The heavy toll has come despite aggressive efforts by Afghan and international relief organizations to provide food and other aid to vulnerable regions before winter set in last year. The U.N. World Food Program, for example, by November had delivered nearly 23,000 metric tons of wheat, oil, rice and other staples to the 17 most winter-affected provinces, enough to feed about 325,000 people until spring.

But as the cold and snow worsened, aid officials said, an unexpected surge in food prices greatly expanded the hunger threat. The cost of wheat flour, the most important staple, rose between 60 and 80 percent, largely because of a drop in food exports from neighboring Pakistan and Iran. Last month, U.N. officials warned that an additional 2.5 million Afghans were at risk and appealed for $77 million to feed them.

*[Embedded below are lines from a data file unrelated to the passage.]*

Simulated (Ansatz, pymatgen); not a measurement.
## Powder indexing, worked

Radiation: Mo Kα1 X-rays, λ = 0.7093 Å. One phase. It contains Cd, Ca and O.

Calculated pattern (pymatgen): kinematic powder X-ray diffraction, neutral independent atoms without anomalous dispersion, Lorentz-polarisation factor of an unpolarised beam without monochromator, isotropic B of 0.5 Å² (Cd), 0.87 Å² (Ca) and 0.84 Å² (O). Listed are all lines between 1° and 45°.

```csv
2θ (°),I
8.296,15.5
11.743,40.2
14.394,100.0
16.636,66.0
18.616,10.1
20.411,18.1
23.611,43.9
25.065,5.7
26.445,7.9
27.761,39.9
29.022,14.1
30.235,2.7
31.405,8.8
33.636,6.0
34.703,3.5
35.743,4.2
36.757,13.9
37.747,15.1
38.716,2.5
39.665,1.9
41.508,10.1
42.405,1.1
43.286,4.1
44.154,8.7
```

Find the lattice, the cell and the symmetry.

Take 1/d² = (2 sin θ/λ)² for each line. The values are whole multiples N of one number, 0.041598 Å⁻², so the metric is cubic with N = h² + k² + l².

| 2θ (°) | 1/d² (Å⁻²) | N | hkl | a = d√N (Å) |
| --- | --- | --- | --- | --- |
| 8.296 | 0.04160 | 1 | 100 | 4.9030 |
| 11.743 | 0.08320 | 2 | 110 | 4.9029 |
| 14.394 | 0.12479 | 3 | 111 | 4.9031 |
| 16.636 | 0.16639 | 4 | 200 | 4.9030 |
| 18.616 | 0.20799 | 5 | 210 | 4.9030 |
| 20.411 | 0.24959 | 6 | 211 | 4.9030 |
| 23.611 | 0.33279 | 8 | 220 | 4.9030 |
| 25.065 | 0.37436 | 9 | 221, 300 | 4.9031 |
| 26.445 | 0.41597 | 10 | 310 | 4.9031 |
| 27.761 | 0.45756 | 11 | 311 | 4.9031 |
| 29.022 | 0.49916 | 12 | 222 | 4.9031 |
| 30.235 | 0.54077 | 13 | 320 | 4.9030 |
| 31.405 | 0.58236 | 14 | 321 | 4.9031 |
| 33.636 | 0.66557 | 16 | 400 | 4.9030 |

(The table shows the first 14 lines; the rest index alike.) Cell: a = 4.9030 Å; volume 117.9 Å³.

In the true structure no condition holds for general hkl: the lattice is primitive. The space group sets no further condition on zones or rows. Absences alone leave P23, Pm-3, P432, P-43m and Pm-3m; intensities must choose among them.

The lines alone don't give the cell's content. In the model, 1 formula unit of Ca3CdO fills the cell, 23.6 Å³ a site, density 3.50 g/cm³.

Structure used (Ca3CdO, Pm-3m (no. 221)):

“Winters here are always severe, and we were well-prepared for this one. But the massive price increases made the conditions much worse,” said Rick Corsino, Afghan country director for the World Food Program. “We calculated there were two and a half million people who before were borderline food-insecure. The price increases pushed them into being high-risk.”

Afghan officials said they had also worked hard to prevent a humanitarian disaster. But they complained that lack of coordination and trust between international aid agencies and the government had delayed the relief delivery.

“The help was there, but not in time,” said Abdul Matin Edrak, director of the national disaster management administration. “The agencies say they cannot send help until they assess the needs. When people start dying, only then they start to assess.” Another problem, he added, is that the vast majority of Afghans are poor, so it is difficult to isolate the neediest. “When a disaster comes, everyone rushes up and says they are suffering.”

While some Afghans have been trapped in remote and inaccessible areas, others have been forced to migrate in midwinter because of domestic conflict or international disputes. Both Pakistan and Iran have recently begun forcing stragglers to return home. Pakistan closed two large Afghan refugee camps near the border, and Iran began detaining and deporting Afghan laborers whose work permits had expired.

Barfaq Mahmad Gul, who worked as a laborer in Iran for five years, was arrested three months ago and driven to western Afghanistan, where the worst snowstorms and the most deaths have been reported. He and his family traveled by truck and on foot across the country to Kabul, where he hoped to find work and a place to live. But the capital is overcrowded, jobs are scarce and many residents live in heatless rooms or ruins. The Guls ended up in Charai Qamber, where they spend their days keeping warm around a charcoal tin-can fire, with no plan beyond surviving the winter.

“This is our life now,” said Gul, 35, whose two small children sat beside him in the tent, barefoot and sniffling. Behind them were plastic bags of clothes and a single cooking pot, lent by the family in the next tent. “There is nothing here for us, but what choice did we have?”

About 70 families recently reached Charai Qamber from the Sangin district of Helmand. Taliban insurgents have fought fiercely to capture the region over the past year, and U.S. and British forces have retaliated aggressively.

“Our house was bombed and my two brothers were killed,” said Rahmatullah, 26, an illiterate farmer, who lifted up a thin jacket to show several half-healed shrapnel wounds. “It’s much warmer where we come from, but it is too dangerous to stay. We are poor people and we do not take sides, but when the Taliban come, the foreigners bomb the whole village. It is better to freeze up here where no one will bother us.”

As Rahmatullah spoke, a convoy of U.S. military vehicles arrived. Hundreds of people began emerging from their tents and hurrying toward the convoy, some pushing wheelbarrows. American military officers at the scene said they had visited the tent colony several times to bring supplies, with soldiers pooling their own money to buy coal.

Armed U.S. troops repeatedly ordered everyone to fall back, and one Afghan soldier began calling out names. One by one, tent families entered the compound and emerged with a large sack of coal and smaller bags of sugar, oil, wheat and tea. They hurried past the resentful stares of those who had not been called and trundled the precious supplies back to their makeshift homes, footsteps crunching on the frozen field of the Afghan winter.